Discussion Post: Beta and Capital Budgeting
Part A: Beta
Visit the following web site or other websites:
Yahoo Finance
a) Search for the beta of your company (Wendy's)
b) In addition, find the beta of 3 different companies within the same industry as your company (Wendy's).
c) Explain to your classmates what beta means and how it can be used for managerial and/or investment decision
d) Why do you think the beta of your company and those of the 3 companies you found are different from each other? Provide as much information as you can and be specific.
Part B: Capital Budgeting
Before you respond to Part 2 of discussion 6 review the following information on Capital Budgeting Techniques
Capital Budgeting Decision Methods
CAPITAL BUDGETING (PRINCIPLES & TECHNIQUES)
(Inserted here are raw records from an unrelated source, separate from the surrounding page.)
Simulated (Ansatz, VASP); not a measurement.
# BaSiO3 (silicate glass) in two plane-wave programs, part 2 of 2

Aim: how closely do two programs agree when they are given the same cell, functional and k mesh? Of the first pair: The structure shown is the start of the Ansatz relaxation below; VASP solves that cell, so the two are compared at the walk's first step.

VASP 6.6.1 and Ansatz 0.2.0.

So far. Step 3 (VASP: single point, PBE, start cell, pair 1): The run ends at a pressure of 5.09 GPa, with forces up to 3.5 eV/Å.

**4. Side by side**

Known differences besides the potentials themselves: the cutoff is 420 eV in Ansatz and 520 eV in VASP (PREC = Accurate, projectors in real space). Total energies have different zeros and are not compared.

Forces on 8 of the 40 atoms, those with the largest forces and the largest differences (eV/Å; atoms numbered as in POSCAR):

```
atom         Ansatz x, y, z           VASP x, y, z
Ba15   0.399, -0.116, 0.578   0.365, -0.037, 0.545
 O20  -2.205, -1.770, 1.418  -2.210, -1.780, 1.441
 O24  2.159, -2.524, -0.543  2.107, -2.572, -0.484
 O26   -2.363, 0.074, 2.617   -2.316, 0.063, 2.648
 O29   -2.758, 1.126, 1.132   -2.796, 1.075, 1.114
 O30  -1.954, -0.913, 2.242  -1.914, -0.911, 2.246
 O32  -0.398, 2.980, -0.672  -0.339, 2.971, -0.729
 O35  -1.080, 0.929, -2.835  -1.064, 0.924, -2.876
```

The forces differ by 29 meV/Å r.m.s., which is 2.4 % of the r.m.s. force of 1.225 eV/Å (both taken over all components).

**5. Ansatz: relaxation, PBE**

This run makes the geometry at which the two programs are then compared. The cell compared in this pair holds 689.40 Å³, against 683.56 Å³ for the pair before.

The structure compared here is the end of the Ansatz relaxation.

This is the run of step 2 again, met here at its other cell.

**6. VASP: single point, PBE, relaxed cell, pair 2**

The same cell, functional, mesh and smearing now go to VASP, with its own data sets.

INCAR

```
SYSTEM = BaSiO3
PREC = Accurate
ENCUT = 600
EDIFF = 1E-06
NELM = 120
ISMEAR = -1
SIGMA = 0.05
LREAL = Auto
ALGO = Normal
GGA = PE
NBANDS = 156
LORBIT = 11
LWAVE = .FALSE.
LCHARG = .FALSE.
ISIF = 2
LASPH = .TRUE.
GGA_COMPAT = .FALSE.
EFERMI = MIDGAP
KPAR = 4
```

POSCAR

To avoid damaging its market value, each company must use the correct discount rate to evaluate its projects. Review and discuss the following:
a) Compare and contrast the internal rate of return approach to the net present value approach. Which is better? Support your answer with well-reasoned arguments and examples.
b) Is the ultimate goal of most companies--maximizing the wealth of the owners for whom the firm is being operated--ethical? Why or why not?
c) Why might ethical companies benefit from a lower cost of capital than less ethical companies?
The response must include a reference list. Using Times New Roman 12 pnt font, double-space, one-inch margins, and APA style of writing and citations.